As we move in to 2021 we will be making our usual plans and dreams for the coming year, one of which is already decided upon.  That leads me to this new blog.  Meal planning our way to financial freedom.  Crazy woman?  Bear with me.
Steve and I don't want to work for someone else for the rest of our working lives.  Many people don't.  Why do we have to work?  To bring in an income.  Why?  We have chosen a lifestyle choice and to have a mortgage.  To pay the mortgage we need to work and continue to earn at least one of our wages just to settle the bills every month.  So why doesn't one of us quit and the other just work?  Well then what would we do if hard times hit, we would have no plan b.  Right now, we have a plan b, one of us goes down, the other steps up and we adapt.
However ideally, we don't want to be tied to that for the remainder of our mortgage term.  
Without dwelling too much and boring you all senseless, we have given ourselves 10 years to pay our 27 year mortgage off.  There's that crazy word again.  
Well we don't HAVE to, we WANT to. Financial freedom in one respect.  Security in another?  There's many varying reasons as to why people would want to pay their mortgage off early.  Maybe you can relate this, maybe it's not a mortgage for you, maybe you want to save money for one reason or another, or simply you just need to figure out how to meet your current mortgage/rent demands.  One thing is for sure, times are really hard for many right now.
In the 4 years or so we have lived here, one thing we have managed to do, which is helping us save towards overpaying the mortgage, is reduce our grocery budget significantly.  From around £600 a month (I'm aware this is spending stupid money from not being organised, buying on a whim and eating out!) to what I think is a reasonable £300 a month.  The only way I have found to do this is planning.  Meal planning, freezer planning and planning your grocery shop.  Meal planning can be reverse planning, which I'll talk about in another post or standard planning (ie planning ahead).  Without sitting down and planning my family's meals out, I wouldn't be able to have a grocery budget of £300.  I refer to this sitting down time as one of my "Kitchen Tasks".  So this blog isn't just (or even mostly) about paying the mortgage off, it's about what we are doing with the grocery and grocery related bills to reduce them and to use those savings to over pay on the mortgage.
Other people will want to reduce their grocery budget for another reason or maybe you don't want to reduce your budget, maybe you struggle with meal ideas and would like to start planning.  Thinking of ideas to cook each day or for the freezer can be overwhelming.
Maybe my blog can help.  What you can expect in the coming posts is to join me at our Farmhouse Kitchen Table and I'll share how I manage all of these activities and my other Kitchen Tasks!  Including weekly menu plans, shopping lists, grocery hauls and related budgets.  Get insight in to our lives and follow our journey to financial freedom with regular updates on everything  I hope you find some useful or inspiring information here and even if not, I'd love for your support as we take on this next chapter in our lives.  Transparent, real life going on here!  Now, final comment for today, remember I said I live on a smallholding (homestead)?  My Aga is my favourite part of the kitchen and in the spirit of the transparency I mentioned, here's me working around a poorly duck at my Aga.



Isn't she beautiful :)
Please leave me a comment below if you're new here (everyone is, it's a new blog!) as I would love to get to know you.  
Bye for now, Tracy x




Wednesday, 11 March 2020

Working full time and running a smallholding

A lot of the YouTube videos we watch, the books and blogs we read or the people we have spoken to think of smallholders and homesteaders as having an 'off grid' mentality.  That they want to disentangle themselves from the rat race, utility companies and live a completely self reliant life, on a hill in the middle of nowhere maybe.  While that's all fine and dandy, Steven and I have to have a realistic approach that works for us.  Would we like to be off grid, totally self reliant and mortgage free.  Yes, we'd probably like to give it a shot before we leave this planet, but we have always been realistic in that we're a little bit different!
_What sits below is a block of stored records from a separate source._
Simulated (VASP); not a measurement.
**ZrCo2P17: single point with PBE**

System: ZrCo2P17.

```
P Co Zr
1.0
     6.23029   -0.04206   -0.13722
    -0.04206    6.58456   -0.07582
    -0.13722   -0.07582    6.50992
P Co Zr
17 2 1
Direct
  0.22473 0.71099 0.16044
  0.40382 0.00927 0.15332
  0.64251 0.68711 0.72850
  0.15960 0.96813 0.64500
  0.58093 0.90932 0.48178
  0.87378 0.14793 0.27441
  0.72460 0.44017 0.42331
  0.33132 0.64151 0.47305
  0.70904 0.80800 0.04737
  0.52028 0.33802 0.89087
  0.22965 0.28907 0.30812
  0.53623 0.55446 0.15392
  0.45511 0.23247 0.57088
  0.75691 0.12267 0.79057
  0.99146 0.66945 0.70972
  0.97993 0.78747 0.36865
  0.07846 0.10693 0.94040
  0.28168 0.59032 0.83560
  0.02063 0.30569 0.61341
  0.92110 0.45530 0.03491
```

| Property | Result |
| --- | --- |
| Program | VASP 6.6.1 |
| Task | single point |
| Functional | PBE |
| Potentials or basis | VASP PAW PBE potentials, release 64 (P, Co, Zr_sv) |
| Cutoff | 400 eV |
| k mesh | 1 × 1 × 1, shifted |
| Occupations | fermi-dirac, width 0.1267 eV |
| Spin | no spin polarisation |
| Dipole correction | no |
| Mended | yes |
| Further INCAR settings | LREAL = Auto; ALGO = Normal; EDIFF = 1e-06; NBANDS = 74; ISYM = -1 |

When we bought the smallholding in January 2016, we did so using a mortgage.  If you follow our blog, you will know this and it won't be a surprise.  Now mortgages these days can take you up to retirement age which you will also know we don't want to have our mortgage around our necks for that long and that we are actively working on maximising our income and minimising our outgoings which will allow us to pay it off sooner.  In order to pay this mortgage, we need to work.

Why am I telling you this?  Because we are priding ourselves on showing people that you can have a mortgage which means you need to work full time and run a smallholding effectively.  We are not joining in the chants to become off grid and to escape the rat race.  We have nothing against that but we know we are accepting of having council tax to pay, a mortgage to clear, utility bills to take care of and so on, for as long as we live in some cases.

What we do do ( :) ) is budget, see where we can reduce bills and save, look to where we can be as self reliant as we can with accepting of these decisions.  For example one of our most expensive outgoings is oil.  We could convert the Aga to solid fuel and live off our trees, but we aren't here often enough to feed it.  We could collect rain water and convert the house non drinking water to use it and buy bottled to drink but realistically, we aren't going to do that any time soon.  There has to be a balance.  So our budget each month takes our incomings, minus the absolute essential outgoings and leaves us with a balance.  How we spend that remaining balance is key.  A fair bit of it goes on insurances, for the cars, house and animals.  If we were off grid, we wouldn't have a vehicle to insure nor insure the animals is my guess, so those expenses wouldn't be there, but then nor would our incomes each month as that isn't self reliant isn it?  

So where are we self reliant, even partially?  We grow as much of our own food as we can and each year we learn and build on the previous year.  We make decisions for things we don't or can't grow ourselves.  For example, we have bananas for breakfast on the meat from we eat beef which we don't raise ourselves.  We are self reliant in chicken and lamb, pork later in the year but not beef or fish.  Again we could choose not to have both, but we don't, we pay for it as we like it and we can right now.

We pretty much run our smallholding before and after work and weekends, so if you are thinking about doing it then don't be put off if you work full time.  I can't comment on other lifestyles being able to manage a smallholding or not as we haven't lived anyhing else ourselves, but we know this one and we know it works.

Before work, we check the livestock and feed them all so they're set for the day.  Depending on what you have this can be anywhere from 10 minutes upwards.  I like to spend a little time watching the animals come out of the pens or coops for the day, seeing them go about their business, have a stretch or for the ducks, get a bath!  On a night is the same, check everything is ok, feed and water them, collect eggs, clean out, whatever needs to be done and before bed lock everything away.  It can take as much or as little time as you like, but it has to be done every day.  There's no days off in smallholding.

We plan as much as we can, plan for the best and the worst, be adaptable and also realistic.  Don't try and take on too much but absolutely do take on as much as you can.  You may find that you can take on more than you think but it depends what character you're like.  I would take on too much and Ste probably less than we could, so between us we balance perfectly most of the time!  

In the coming weeks I will do some posts on what organising looks like here and share our ideas and thoughts with a hope that people may find them helpful.